Closed GuitarML closed 1 year ago
What is the progress status?
@38github I ran a few initial tests with two hidden stateful LSTM layers followed by a dense layer, but wasn't able to get it to converge. It could be something I'm doing wrong in setting up the training. I think it's a safe bet to go ahead with the non stateful LSTM, it seems to work well for this application.
I have a new plugin prototype for this model, it works well in real time using the following parameters:
Conv1d filters: 4 LSTM hidden units: 24 Input size: 120
I made a video for the new plugin with some brief sound samples:
@GuitarML
In the original paper, as you said earlier, the LSTM models have no convolutional layers. The LSTM model is just one single layer LSTM unit, that has an input size of one (the current sample). The LSTM is also stateful. At each time-step, the LSTM hidden state is updated and input into the fully connected layer, and the output of that fully connected layer is the model's predicted output sample (optionally the input sample can be added to the model prediction too, although the model should work either way).
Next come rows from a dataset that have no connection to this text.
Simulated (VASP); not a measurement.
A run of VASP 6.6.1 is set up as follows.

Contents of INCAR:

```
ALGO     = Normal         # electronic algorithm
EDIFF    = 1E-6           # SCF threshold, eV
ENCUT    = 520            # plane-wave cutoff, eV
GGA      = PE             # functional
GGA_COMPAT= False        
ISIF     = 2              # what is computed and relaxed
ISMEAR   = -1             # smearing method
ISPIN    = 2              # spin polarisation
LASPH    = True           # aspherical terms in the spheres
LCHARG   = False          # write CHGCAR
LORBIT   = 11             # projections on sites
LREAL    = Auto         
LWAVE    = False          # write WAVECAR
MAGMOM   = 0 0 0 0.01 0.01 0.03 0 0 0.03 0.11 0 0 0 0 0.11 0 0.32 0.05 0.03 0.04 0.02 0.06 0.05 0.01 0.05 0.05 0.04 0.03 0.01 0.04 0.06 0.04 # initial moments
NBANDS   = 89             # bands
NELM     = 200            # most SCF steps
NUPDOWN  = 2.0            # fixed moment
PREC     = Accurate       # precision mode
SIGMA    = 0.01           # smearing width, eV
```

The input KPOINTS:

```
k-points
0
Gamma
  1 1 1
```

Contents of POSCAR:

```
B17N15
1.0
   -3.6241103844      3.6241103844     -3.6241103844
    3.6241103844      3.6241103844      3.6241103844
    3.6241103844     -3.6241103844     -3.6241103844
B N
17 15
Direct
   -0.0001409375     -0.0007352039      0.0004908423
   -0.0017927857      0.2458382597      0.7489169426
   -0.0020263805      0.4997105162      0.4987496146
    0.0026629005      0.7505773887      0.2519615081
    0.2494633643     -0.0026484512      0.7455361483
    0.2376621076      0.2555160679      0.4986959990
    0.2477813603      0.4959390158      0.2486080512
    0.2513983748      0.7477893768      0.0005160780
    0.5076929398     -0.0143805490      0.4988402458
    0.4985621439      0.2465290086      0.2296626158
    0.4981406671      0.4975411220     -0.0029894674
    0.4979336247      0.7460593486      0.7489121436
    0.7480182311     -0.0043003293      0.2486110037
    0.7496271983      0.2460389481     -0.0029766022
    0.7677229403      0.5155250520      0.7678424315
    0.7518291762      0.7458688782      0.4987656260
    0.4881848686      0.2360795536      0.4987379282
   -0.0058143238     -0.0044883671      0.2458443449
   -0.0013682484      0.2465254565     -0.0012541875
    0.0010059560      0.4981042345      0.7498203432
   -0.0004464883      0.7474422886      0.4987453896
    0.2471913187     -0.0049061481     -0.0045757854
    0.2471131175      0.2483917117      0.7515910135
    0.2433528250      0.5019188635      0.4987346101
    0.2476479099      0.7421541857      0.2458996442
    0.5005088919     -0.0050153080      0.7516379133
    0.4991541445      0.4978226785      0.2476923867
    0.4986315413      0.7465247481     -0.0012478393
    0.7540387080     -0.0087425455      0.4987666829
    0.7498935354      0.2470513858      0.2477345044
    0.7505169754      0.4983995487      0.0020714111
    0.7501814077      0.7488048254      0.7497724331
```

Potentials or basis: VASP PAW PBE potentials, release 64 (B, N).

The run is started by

When you tried your model previously with the stateful LSTMs, was the loss making any progress? If you have any questions about how we trained the models in the paper, I am happy to help! I just came across this repo recently, it looks really cool!
I'm curious about your model on 'SmartAmpPro', is the convolutional layer being applied over an input size of 120 samples, reducing it to 24 samples that are input into the LSTM? 5-minutes of training time on CPU is really fast!
@Alec-Wright thanks for the response! When I tried using a stateful LSTM layer in keras the loss never went below about 0.9. I didn’t spend too much time on it, but I suspect there was something wrong with either my loss calculation or how I set up the layers in Keras.
On SmartAmpPro I have two conv1d layers, so the output of the second layer is (1, 4) I believe. The exact training code is in the ‘resources/train.py’ file. I would love for someone with more experience in c++ to optimize my inference code, I imagine it could be a bit faster, and would allow for larger, more accurate models in real time. Since I don’t use stateful LSTMs there’s probably a way to calculate the samples in parallel.
Here’s the training code, model starts at line 105: https://github.com/GuitarML/SmartAmpPro/blob/main/resources/train.py
This goes without saying but thanks for your research on the subject! As a guitarist and a software engineer I just had to see what I could do with the the technology from your research papers. I imagine this kind of software is going to be all over the music industry soon.
After further inspection on the original research paper, I believe the LSTM model described is different from the implementation in GuitarLSTM. It describes using two hidden layers, which I initially thought were two conv1d layers, but I think they meant two stacked LSTM layers. In that case, the model would look like this:
That would explain why the model had to be trained for 500 epochs, and also why it took 20 hours on a high end GPU. The model would take in a single audio sample, as opposed to the "input_size" amount.
Either way, the conv1d layers seem to offer a significant speed advantage while training. The conv1d layers allow for a large input_size, while reducing number of parameters going into the LSTM layer. The configuration has yet to be tested in a real time application.
The paper also describes adding the input to the output, so that the model only has to learn the difference. This technique is not implemented in GuitarLSTM.
Experimentation on the model stack would be beneficial to finding an optimal approach. Feel free to share any findings here, or on the facebook group (intended for discussion on model training). Link to facebook Community Group: https://www.facebook.com/groups/674031436584335/?ref=pages_profile_groups_tab&source_id=102883764967858
Update: Keras uses LSTM stateful=false by default, which means hidden and cell states aren't carried to the next step. Based on the statements in the paper, it appears they use a stateful LSTM, which is another difference.